This blog was written by John D. Wilson, former Deputy Director for Regulatory Policy at the Southern Alliance for Clean Energy.
Guest Blog | July 9, 2011 | Energy EfficiencyEnergy efficiency is under attack. Its opponents want us to believe that energy efficiency does not exist.
The battle to stop government from reducing energy waste echoes decades of struggle to stop the environmental assault on public health. Intentional efforts to discredit facts leaves the public in a room that is empty of solutions, where it seems nothing can be done.
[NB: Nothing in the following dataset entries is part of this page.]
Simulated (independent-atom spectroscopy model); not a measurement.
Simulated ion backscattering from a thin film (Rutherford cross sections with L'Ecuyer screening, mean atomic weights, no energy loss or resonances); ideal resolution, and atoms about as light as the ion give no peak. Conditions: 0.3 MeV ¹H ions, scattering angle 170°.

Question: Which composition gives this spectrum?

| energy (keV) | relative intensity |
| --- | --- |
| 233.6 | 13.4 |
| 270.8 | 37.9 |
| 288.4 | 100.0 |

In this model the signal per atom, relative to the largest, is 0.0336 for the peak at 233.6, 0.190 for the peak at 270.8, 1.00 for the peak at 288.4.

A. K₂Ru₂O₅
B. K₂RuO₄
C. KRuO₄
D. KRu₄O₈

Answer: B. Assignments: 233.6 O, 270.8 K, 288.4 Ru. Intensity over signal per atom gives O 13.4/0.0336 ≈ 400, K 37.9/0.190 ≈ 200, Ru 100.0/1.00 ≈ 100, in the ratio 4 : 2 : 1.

In her “urgent and eloquent plea to confront the holocaust that is global pollution and the rising catastrophe of global climate change,” epidemiologist Devra Davis recalls a conversation with economist Jae Edmonds. He explained why the Intergovernmental Panel on Climate Change had not yet estimated the public health costs of reducing the air pollution associated with global warming pollution. He replied:
“In our models, we assume that all public health benefits have already taken place. They are kind of like hundred dollar bills lying on the ground. They do not exist, because if they did, they would all be picked up.”
Energy efficiency isn’t any more difficult to dismiss into non-existence than public health improvements. In the view of some ivory-tower economists, the market is already perfect, and energy efficiency isn’t, well, efficient.
These arguments aren’t merely wrong, they are used to distract us from real opportunities. And these distractions mean that the “hundred dollar bills” of energy efficiency are not lying on the ground. They are in the bank accounts of those who sell the energy that is wasted.
Lightbulb efficiency standards: Opponents attack a solution that will save energy and money
In 2007, a bipartisan majority of Congress enacted legislation that led to the first-ever energy efficiency standards for lightbulbs. President George W. Bush signed the legislation, and his energy policy officials endorsed the lightbulb standard, which ACEEE estimated would save electricity users $3 billion by 2030.
Today this standard is under attack. It is not difficult to debunk the myths and claims used to attack lightbulb efficiency standards. It is not hard to get elected if you are an advocate for taking steps to stop causing global warming. But …
… but it may be impossible to use even the best evidence persuasively. As Andrew Hoffman has written, “providing more contrary scientific evidence to people disinclined to [accept the scientific consensus regarding climate change] … could actually make [climate skeptics ] more resolute in resisting conclusions at variance with their cultural beliefs.”
Hoffman carefully, and correctly, distinguishes the “organized denier movement … run by professional advocacy organizations working to discredit climate change” from the cultural skeptics who are so resistant to persuasion. And when you fuel the debate with tinder laid by the organized denier movement and the accellerant poured on by ambitious politicians, it ignites a battle intended to destroy solutions.
If this was a debate, and not a battle, we’d be thinking about the role of government in promoting innovation.
And if we cared about innovation and progress, we’d try to better understand the role of government efficiency standards. As Roger A. Pilke, Jr. has written, “Technologies and the standards that guide their deployment have … been so successful, in fact, that the role of government has become invisible — so much so that even members of Congress should be excused for believing the government has no business mandating your choice of light bulbs.”
Pilke is correct that government’s role in promoting innovation has become invisible, but I’m not so sure that it is due to success. Rooms can be emptied, heroes forgotten, accomplishments made invisible.
Devra Davis recounts the view of environmental health scientists John Spengler: “It is not enough to be right. You have to publish your findings on something subject to controversy over and over and over again.”
Supporting the energy saving … money saving lightbulb efficiency standards will help Americans. But will it convince the skeptics that there is an opportunity to do something good for society, to help people save money and pollute less? That opportunity does not seem to exist.